Hurling's guessing game begins

Timmy Sheehan casts an eye over the eight clubs hoping to lift the Neilus Flynn Cup at the end of the County SHC

Kerry's season ambitions, both in the League (Division 2A) and the Championship (Joe McDonagh Cup), weren't fully realised, but that McDonagh Cup win over Offaly in the final game in the Austin Stack Park afforded everybody in the hurling community a tremendous boost at quite an opportune time.

Defeat and relegation would have put a severe dent on the tremendous work undertaken by Fintan O'Connor and his management team since 2017.

Being in the second tier and remaining there is an achievement for Kerry, given that such as Antrim, Westmeath, Laois and Carlow are counties with a strong hurling tradition, and ones that have made considerable progress in recent years. The fact that Offaly have slipped down a grade confirms that Kerry are currently ranked alongside teams of genuine quality if, realistically, somewhat adrift of the top tier.

All of those players who featured for Kerry this year will have come back to their clubs with a spring in their step, confident of their capabilities, given the benefits which playing at inter-county will bring. The gap of three weeks since the Offaly game gives these players the necessary time to recharge the batteries, and affords the team management the opportunity to get their championship fifteen fully operational. So these past few weeks will have been pretty full on for all of the teams involved in terms of endeavouring to get everybody up to championship pace.

Defeat in the first game won't eleminate any team, but the draw made means that there is going to be a few of the top seeds in the hat for round two. So, while some might view the first round games as somewhat meaningless given that everybody will still have a second bite of the cherry, it's always better to be in control of one's own destiny, operating from the front row on the grid.

League form will not really provide a clear indication of any teams prospects given that there isn't any relegation in that competition, while the absence of the inter-county contingent lessens considerably the strength of most of the teams. Last year's championship might provide some indication, but any prediction in terms of who might ultimately end up as outright winners is mere conjecture at this stage. The fact that four clubs have shared the titles over the last ten years indicates that, maybe, the champions will emerge from the top three or four ranked teams in the roll of honour. Clubs who are endeavouring to bridge a significant gap in terms of their last win in the competition might find it difficult to instill the type of belief and confidence so necessary to get over the line. Having said that, Limerick defied all of those odds to capture last year's All Ireland crown.

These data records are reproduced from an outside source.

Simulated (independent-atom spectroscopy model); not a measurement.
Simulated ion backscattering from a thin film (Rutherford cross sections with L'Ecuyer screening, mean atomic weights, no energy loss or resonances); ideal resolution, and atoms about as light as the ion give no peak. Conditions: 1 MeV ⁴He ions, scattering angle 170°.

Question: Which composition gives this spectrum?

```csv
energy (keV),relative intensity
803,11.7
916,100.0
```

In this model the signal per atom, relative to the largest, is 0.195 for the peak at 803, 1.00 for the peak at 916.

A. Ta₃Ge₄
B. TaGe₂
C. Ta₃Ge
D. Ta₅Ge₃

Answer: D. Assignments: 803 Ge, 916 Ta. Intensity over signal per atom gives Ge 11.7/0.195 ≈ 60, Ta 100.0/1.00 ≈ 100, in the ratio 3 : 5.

For the defending champions Lixnaw, they will attempting to put title wins back to back for the first time in their history, and they have been ever present at the business end of the season since 2005, contesting eight finals and winning four of those. Last year's success must have been particularly sweet, given that it was achieved very much against the odds. Having been beaten by Causeway in Round 2 (2-15 to 0-12) they reversed that result in the semi-final (1-17 to 0-15) and went on to edge out Kilmoyley in a pretty pulsating and dramatic final.

Shane Conway, obviously, will be central to their prospects, and given his performances with UCC in the Fitzgibbon Cup he could, maybe, have an even bigger impact on proceedings this time round. They will be strongly fancied to progress from a round one meeting with Ballyheigue, and with a potent mix of youth and experience they will again be a short odds bet.

Kilmoyley, having bridged a 30-year gap in 2001, have won eight titles since then, including a four-in-a-row. They also lost three finals, all of them to Lixnaw, and last year's loss - and the manner of it - will surely be a motivating factor in terms of their ambitions to land their 25th title. Two of their wins in last year's competition were by a single point, against Crotta and Ballyduff, while they lost to Lixnaw twice, by the bare minimum in round one, and by two points in the final. So while they have remained extremely competitive they haven't always been entirely convincing since their last title win in 2016. Daniel Collins remains their standout performer, and despite carrying an injury he scored 2-26 for them in last year's championship. Now back to full fitness he will key to their prospects this season.

Championship specialists Ballyduff, having won more titles than anybody else, will fancy their chances against all opposition, and that belief will always make them strong championship contenders. They scored six goals in their opening two games last year, but failed to raise a green flag in the semi-final and lost out to Kilmoyley by the bare minimum, 0-20 to 0-19. With the inspirational Mikey Boyle in such a rich vein of form of late, and the potential always of goals from the likes of Jack Goulding and the Boyle brothers, Padraig and Aidan, they are always going to be right there in the mix.

Once again Causeway are being talked up big time by a lot of people in terms of their prospects in much the same way as last season when they promised so much initially with those wins over St Brendans and Lixnaw, but dissapointed in their semi-final loss to Lixnaw. More than half of their starting fifteen have featured for Kerry so certainly they have the personnel capable of regaining the title after a lapse of 21 years. However, having fallen short before with the weight of expectations on their shoulders, the jury is still out in terms of their particular prospects.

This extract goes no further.